March 19 (Bloomberg) -- Euro-area finance ministers told Cyprus to raise 5.8 billion euros ($7.5 billion) from bank depositors to unlock emergency loans, maintaining the revenue target while suggesting sparing small-scale savers.
The finance chiefs from the 17 euro countries kept the pressure on Cyprus as they signaled flexibility in applying the tax announced three days ago. The levy sparked outrage in the island nation and concern among investors about setting a precedent by breaking the taboo against raiding bank accounts.
“Cypriot authorities will introduce more progressivity in the one-off levy compared to what was agreed on March 16, provided that it continues yielding the targeted reduction of the financing envelope and, hence, not impact the overall amount of financial assistance,” the ministers said in a statement following a teleconference late yesterday.
With Cypriot lawmakers voting today on how to spread the burden among account-holders and the proposed bank tax roiling markets, the U.S. called for a “responsible and fair” resolution to the financial crisis in Cyprus, the fifth euro country to seek a bailout since 2010. The euro slipped in early European trading on concern that Parliament will reject the deal.
The euro traded at $1.2942 as of 8:40 a.m. Frankfurt time, falling from as high as $1.2970. Futures on the Euro Stoxx 50 Index fell 0.4 percent.
“I don’t think about plan Bs,” French Finance Minister Pierre Moscovici said in Paris today. “We’re in a plan A. Everyone has to assume his responsibilities.”
Cypriot President Nicos Anastasiades told German Chancellor Angela Merkel in a call yesterday before the ministers’ call he didn’t think his lawmakers would pass the levy, according to a Cypriot government official.
Merkel told him that he could only negotiate a rescue package with the so-called troika, which comprises the European Commission, the European Central Bank and the International Monterary Fund, according to a German government official.
The Treasury Department is “monitoring the situation in Cyprus closely,” and Secretary Jacob J. Lew has been speaking with his European counterparts, the department said in an e-mailed statement. “It is important that Cyprus and its euro-area partners work to resolve the situation in a way that is responsible and fair and ensures financial stability.”

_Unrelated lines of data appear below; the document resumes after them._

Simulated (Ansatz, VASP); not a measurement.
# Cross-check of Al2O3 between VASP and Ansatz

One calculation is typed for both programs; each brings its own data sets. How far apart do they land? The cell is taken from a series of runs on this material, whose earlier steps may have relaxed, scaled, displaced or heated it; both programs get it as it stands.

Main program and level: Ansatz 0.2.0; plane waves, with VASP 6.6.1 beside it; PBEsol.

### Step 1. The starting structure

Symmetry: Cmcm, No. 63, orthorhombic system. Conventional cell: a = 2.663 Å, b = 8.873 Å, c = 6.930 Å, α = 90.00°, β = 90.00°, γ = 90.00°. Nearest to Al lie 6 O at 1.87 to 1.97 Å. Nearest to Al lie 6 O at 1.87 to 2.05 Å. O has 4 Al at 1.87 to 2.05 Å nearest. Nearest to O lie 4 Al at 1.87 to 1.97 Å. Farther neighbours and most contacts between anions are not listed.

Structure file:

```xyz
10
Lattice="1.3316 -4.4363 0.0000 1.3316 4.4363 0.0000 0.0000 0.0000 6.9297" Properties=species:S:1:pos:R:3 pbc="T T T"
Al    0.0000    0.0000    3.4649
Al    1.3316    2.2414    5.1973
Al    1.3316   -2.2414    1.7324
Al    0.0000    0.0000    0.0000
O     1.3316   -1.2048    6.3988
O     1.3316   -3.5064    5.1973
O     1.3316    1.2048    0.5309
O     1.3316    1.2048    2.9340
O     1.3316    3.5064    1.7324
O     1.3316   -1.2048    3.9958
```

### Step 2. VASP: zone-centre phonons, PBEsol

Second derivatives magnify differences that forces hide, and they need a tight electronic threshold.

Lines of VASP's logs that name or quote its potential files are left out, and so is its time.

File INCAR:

Cyprus could meet its target of generating 5.8 billion euros by imposing a 15.6 percent levy on bank deposits of more than 100,000 euros and no levy on deposits below that amount, a European Union official said on condition of anonymity.
The levy, part of the 10 billion-euro rescue package, initially called for a tax of 6.75 percent of all deposits up to 100,000 euros and 9.9 percent above that.
Cypriots woke up on March 16 to find bank transfers frozen as the country’s authorities prepared to remove the tax from accounts before banks were scheduled to reopen on March 19. The Cypriot central bank has since declared bank holidays until March 21 to avert the prospect of account-holders withdrawing all their savings.
Branches of Cypriot banks in Greece also will be closed, the Greek Finance Ministry said in a statement. Greek banks have expressed interest to the Bank of Greece in acquiring Greek units of Cypriot banks, the ministry said.
Scenes of Cypriots lining up at cash machines raised the specter of capital flight elsewhere and threatened to disrupt a market calm since the ECB pledge in September to backstop troubled nations’ debt. With no government in Italy, Spain in the throes of a political scandal and Greece struggling to meet the terms of its own bailout, more turmoil could hamper efforts to end the crisis.
Television images of people lining up for cash in Cyprus have a very powerful “psychological contagion” effect, said former ECB Executive Board member Lorenzo Bini Smaghi.
“The television really scares people and not everybody knows how different Cyprus is from Italy or Spain,” Bini Smaghi said at a forum in Hong Kong today. He told Bloomberg Television earlier that the decision to levy bank deposits was made by Cyprus and not Europeans as a whole, and is in his view, an unfair choice.
Reserve Bank of Australia Deputy Governor Philip Lowe said the decision to force Cypriot savers into a bailout was a “step back” for the region and could increase instability in the financial system.
The Cypriot parliament will meet at 6 p.m. today after the session was postponed twice over the past two days as Anastasiades tried to muster support for a rescue that includes the euro area’s first move to penalize depositors. Parliament speaker Yiannakis Omirou said postponing the vote was to allow the government to examine changes to the legislation.
With Anastasiades’s Disy party holding 20 seats in the 56-seat legislature, he needs at least nine more votes to secure approval. The communist Akel party, which controls 19 seats, and the Edek party, with five seats, have both said they will vote against the bill. State-run CYBC said that DIKO, with eight seats, would also vote against the bill.
European officials have struggled to find an agreement that would rescue Cyprus, which accounts for less than half of a percent of the euro region’s economy, without unsettling investors in larger countries. Other elements of the rescue include asset sales and an increase in the corporate tax rate to 12.5 percent from 10 percent.